For the purpose of identification titles have of late years been given to the various nameless collections of glosses, derived partly from their first lemma, partly from other characteristics, as glossae abstrusae; glossae abavus major and minor; g. affatim; g. ab absens; g. abactor; g. Abba Pater; g. a, a; g. Vergilianae; g. nominum (Goetz, Corp. ii. 563, iv.); g. Sangallenses (Warren, Transact. Amer. Philol. Assoc. xv., 1885, p. 141 sqq.).
A chief landmark in glossography is represented by the Origines (Etymologiae) of Isidore (d. 636), an encyclopedia in which he, like Cassiodorus, mixed human and divine subjects together. In many places we can trace his sources, but he also used glossaries. His work became a great mine for later glossographers. In the tenth book he deals with the etymology of many substantives and adjectives arranged alphabetically according to the first letter of the words, perhaps by himself from various sources. His principal source is Servius, then the fathers of the Church (Augustine, Jerome, Lactantius) and Donatus the grammarian. This tenth book was also copied and used separately, and mixed up with other works (cf. Loewe, Prodr. 167. 21). Isidore’s Differentiae have also had a great reputation.

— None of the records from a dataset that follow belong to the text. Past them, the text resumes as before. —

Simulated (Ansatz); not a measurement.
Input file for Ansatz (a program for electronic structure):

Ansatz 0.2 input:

Next comes the Liber glossarum, chiefly compiled from Isidore, but all articles arranged alphabetically; its author lived in Spain c. A.D. 690-750; he has been called Ansileubus, but not in any of the MSS., some of which belong to the 8th century; hence this name is suspected to be merely that of some owner of a copy of the book (cf. Goetz, “Der Liber Glossarum,” in Abhandl. der philol.-hist. Class, der kön. sächs. Ges. xiii., 1893; id., Corp. v., praef. xx. 161).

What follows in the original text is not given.